The DEA, or the Drug Enforcement Agency, has a very checkered past in its mandate to eradicate drugs from the country. Ostensibly, DEA agents keep narcotics off the streets, but as anyone can see today, it is very ineffective in its mandate. Illicit drugs still trickle into the country every day. Yet, funding and resources keep pouring into the agency, as if it were an effective police force. There are many examples of DEA agents running amok, but the politically correct narrative doesn’t allow for discussing the DEA as a rogue and ineffective organization. Much of the optics about the DEA are manufactured for political purposes, i.e. federal monies trickling down through the establishment. The agency, itself, is very adept at protecting itself from scrutiny. Fortunately for us, the truth eventually trickles out.
The latest example is from 2012, when members of the DEA’s Foreign-deployed Advisory Support Teams (FAST), working alongside Honduran forces killed four Honduran civilians, including a 14-year-old child. Since then, the DEA has maintained its innocence about the incident arguing that it had video evidence to prove it. However, they have refused to release the video until they were forced to recently.

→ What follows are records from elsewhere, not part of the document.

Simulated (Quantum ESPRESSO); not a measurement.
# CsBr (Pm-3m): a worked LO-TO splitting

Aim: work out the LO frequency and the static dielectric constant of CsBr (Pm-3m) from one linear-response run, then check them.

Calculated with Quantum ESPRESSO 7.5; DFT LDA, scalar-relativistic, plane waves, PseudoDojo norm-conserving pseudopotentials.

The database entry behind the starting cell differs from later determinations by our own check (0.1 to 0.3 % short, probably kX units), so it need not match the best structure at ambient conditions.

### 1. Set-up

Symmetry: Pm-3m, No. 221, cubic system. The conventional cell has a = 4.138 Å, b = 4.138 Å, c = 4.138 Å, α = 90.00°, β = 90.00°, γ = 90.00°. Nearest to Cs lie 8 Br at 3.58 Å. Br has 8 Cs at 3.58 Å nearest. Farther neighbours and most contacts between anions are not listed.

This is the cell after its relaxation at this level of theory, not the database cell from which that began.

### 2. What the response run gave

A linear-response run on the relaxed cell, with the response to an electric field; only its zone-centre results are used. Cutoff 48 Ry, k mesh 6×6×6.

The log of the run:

The New York Times details in “D.E.A Says Hondurans Opened Fire During a Drug Raid. A Video Suggests Otherwise,” by Mattathis Schwartz, published yesterday, the DEA cover up of the murder of the Honduran civilians. According to the article, after the DEA team and Honduran police attempt to interdict a drug transaction in the jungle, one DEA agent and two Honduran police officers pursued an empty drug-laden canoe into the river. As the agents try to get the boat back to shore, a water taxi, carrying civilians collided with the drug-laden canoe.
The agents opened fire on the civilians, killing four and injuring three. For years the DEA argued that its agents returned fire because they had been fired upon. They argued they had infrared video to prove it, but refused to release it to the public. They accused the victims of being drug runners.
In May 2017, the Office of the Inspectors General for the Department of Justice and the Department of State released a report on three deadly incidents involving DEA agents in Honduras. The report documented the May 11, 2012 incident involving the canoe, another incident on June 23 and another incident on July 3. All three incidents involved the DEA FAST teams in Honduras.
The reports found that the DEA lied to Congress and to the press about the incidents and the nature of the DEA operations in Honduras. The DEA disbanded the FAST teams in 2015. The OAG report pointed out that the DEA was supposed to be operating in a support capacity alongside the Honduran police, but instead the DEA FAST teams took command on the ground in Honduras, directing operations in violation of its operating agreements.
According to yesterday’s New York Times article, the video that the DEA argued would exonerate it was released to the public. The newspaper reports that the video does not exonerate the DEA, but rather shows that the civilians did not open fire on the DEA teams, as the DEA had long argued. The DEA had lied and, additionally, the OAG report documented instances of the DEA misleading Congress about its operations.
In 1985, DEA agent Enrique Camarena was killed in Guadalajara under orders of Miguel Angel Felix Gallardo, one of the godfathers of the Mexican drug cartels. The incident created much animosity between the United States and México. Although the DEA has been allowed to operate in México for years, the rules under which they operate have been controversial in both countries. The Mexican government strictly limits the role DEA agents operate under while working in México. The United States government and the DEA complain that México is too restrictive for the DEA agents and endangers their lives.
Through its history in México, the DEA has been accused of numerous violations by Mexican officials and the DEA has accused Mexican officials of corruption. The latest revelations of the DEA lying to Congress and to officials is just one more example of an agency whose agents have mostly gone rogue. For law enforcement to be effective, it must be trusted. But the DEA has an extensive record of lying to government officials, making it impossible to trust the agency to carry out its mission and to be forthright about its activities.
What ? Mexico and all the Latin American countries are riddled with corruption and you are appalled about some rogues in DEA. Note, I stated sine not all.